Friday, July 16, 2010

And I gladly stand up next to you...


Well kids, I'm back. And there is a LOT to tell.

So much, in fact, that most of it will never reach the blogging world.

But I'll do my best to give you the highlights, which should be a lot easier to do when I'm not in a deliriously hot, non-air conditioned, smokey city.
The best news is that I no longer have to deal with websites being in German.
Oh what? Why yes. I HAVE been navigating myself through in a language other than my native tongue. Impressed? Grateful? You probably shouldn't be. Believe it or not, it wasn't too difficult to figure out which box I write my e-mail in and which one I write my password in.
Difficult or not, however, seeing English everywhere has been a big fat party.
And I'm sure glad I was invited.

Recap of the most incredible month of my life thus far, Part One: Study Tour

I'm gonna make this easy and just give you the numbers:

12 different cities
(Dresden, Leipzig, Weimar, Eisenach, Bamberg, Nuernberg, Creglingen, Rothenburg, Heidelberg, Wetzlar, Goslar, Wittenberg)

15 Cathedrals

10 different hostels.
One of which was in a castle.

37 hours on a bus.

3,487 dried-out rolls with warm cheese and/or nutella for breakfast.
Balanced out by eating 102 scoops of ice cream between 6 of us.

Overall the tour was long, hot, tiring, inspiring and incredible!
You couldn't pay me any amount of money to replace it but you probably couldn't pay me any amount of money to do it again. Once in a lifetime baby.

Part two: Secret Trip

So one day I was sitting in my English 291 class discussing the Canterbury Tales for the third day in a row, and I had just eaten the same meatball sandwich from Subway that I have had every time I've gone to Subway since I discovered the Wilkinson center freshman year, and I was nervously thinking about how I had contemplated wearing a solid-colored-Shade-shirt to school that morning (I hyphenate because in Provo those four words together create a term that overwhelmingly dominates the female population's closet space), and I was getting even more agitated by the fact that I actually OWNED a solid-colored-Shade-shirt. Then the real kicker came when it dawned on me that, not only had I almost agreed to hike the Y that weekend (something I have narrowly avoided doing since taking on the repute of "cougar"), but that I had almost done so by clicking "accept" on a Facebook event invite. It was then, as I realized that I was sinking deeper and deeper into the pits of Provo mediocrity, that I made an executive decision:

I needed to do something to re-instate my previously stalwart strike on all things commonplace.
Namely: move my plane ticket to a week after my German study abroad, not tell a soul what I was doing or where I was going, and disappear into the world to re-discover my self-proclaimed strike against the boring and redundant life I was migrating towards.

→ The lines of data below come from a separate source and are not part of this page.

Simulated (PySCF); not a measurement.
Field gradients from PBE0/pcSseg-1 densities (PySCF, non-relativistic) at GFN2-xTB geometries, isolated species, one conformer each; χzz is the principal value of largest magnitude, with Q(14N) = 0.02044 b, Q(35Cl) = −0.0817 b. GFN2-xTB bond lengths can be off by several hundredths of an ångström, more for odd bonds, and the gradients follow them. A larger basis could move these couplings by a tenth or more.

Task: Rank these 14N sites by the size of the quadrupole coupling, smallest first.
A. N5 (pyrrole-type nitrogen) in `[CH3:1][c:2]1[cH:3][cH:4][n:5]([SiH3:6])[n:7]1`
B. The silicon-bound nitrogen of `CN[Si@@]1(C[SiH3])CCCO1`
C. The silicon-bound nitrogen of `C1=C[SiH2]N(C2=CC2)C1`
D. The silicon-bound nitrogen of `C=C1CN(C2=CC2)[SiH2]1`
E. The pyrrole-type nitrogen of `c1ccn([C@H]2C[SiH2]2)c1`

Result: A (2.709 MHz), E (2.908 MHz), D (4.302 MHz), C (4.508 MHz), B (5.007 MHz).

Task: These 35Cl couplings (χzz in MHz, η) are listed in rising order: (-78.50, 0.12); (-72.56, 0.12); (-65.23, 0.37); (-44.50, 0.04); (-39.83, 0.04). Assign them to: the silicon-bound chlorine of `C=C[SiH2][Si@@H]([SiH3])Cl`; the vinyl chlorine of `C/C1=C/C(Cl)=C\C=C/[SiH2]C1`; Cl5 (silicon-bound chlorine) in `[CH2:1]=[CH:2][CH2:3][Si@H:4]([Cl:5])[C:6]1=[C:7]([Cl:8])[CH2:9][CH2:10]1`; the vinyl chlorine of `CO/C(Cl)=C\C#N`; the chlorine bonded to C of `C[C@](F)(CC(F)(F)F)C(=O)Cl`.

Four Months, a little bit of planning and 5,000 miles later I found myself on a flight to London, clueless, penniless, and absurdly happy with my decision.
It was only then, as I was actually in the air that I took a second and thought about the real consequences of my decision. I was going to a country I'd never been to, sleeping with people I'd never met, with money I didn't really have. "Well," I thought, "No turning back now. I'm going to London." And then I thought, "Unless we crash."
Sometimes life is funny like that, only giving you two options. Die, or go to London. It was a tough decision. Mostly because I didn't know what they'd be serving for breakfast at my hostel.

London: The city of signs. Everywhere I went there was some goofy slogan or warning. Here's one: (if you haven't noticed I'm really into colons these days: not the body part.)
The funniest part about this sign was that the weekend I was there, one of the two elevators they had available to prevent any catastrophic use of the formidable 123 stairs was broken. To handle this crisis they had ushers there politely encouraging any brave soul who felt they could physically handle it, to attempt the stairs. Boy. Life in the big city can really get crazy.

Probably the only downside to traveling by yourself (besides the fact that there was nobody there to hear me talk incessantly about how incredible it was to see the chair Charles Dickens sat in, and the books Charles Dickens read, and the handkerchief Charles Dickens blew his nose in) is that there's no way to hide the fact that you took pictures of yourself. I guess I could make up some story about how a hot British boy took this for me, but then everyone would be all like "oohh Katie, tell us the story..." and then I would have to actually make up some hot British boy and then I'd probably to have to have some sort of fake Skype conversation with him and accidentally start speaking in a British accent and then be all "Oh. Sorry. I just hear it so much from my real-life British boyfriend," and then one day I might want a real boyfriend and everyone would be like "Hey man, watch out. I think she has some boyfriend from another country."

Anyways, for the sake of preserving any sort of future in dating I may have we're just going to go with, "Yeah, I took a picture of myself." But it's mostly because I was writing on the grass outside Westminster Abbey. Who doesn't want proof of that?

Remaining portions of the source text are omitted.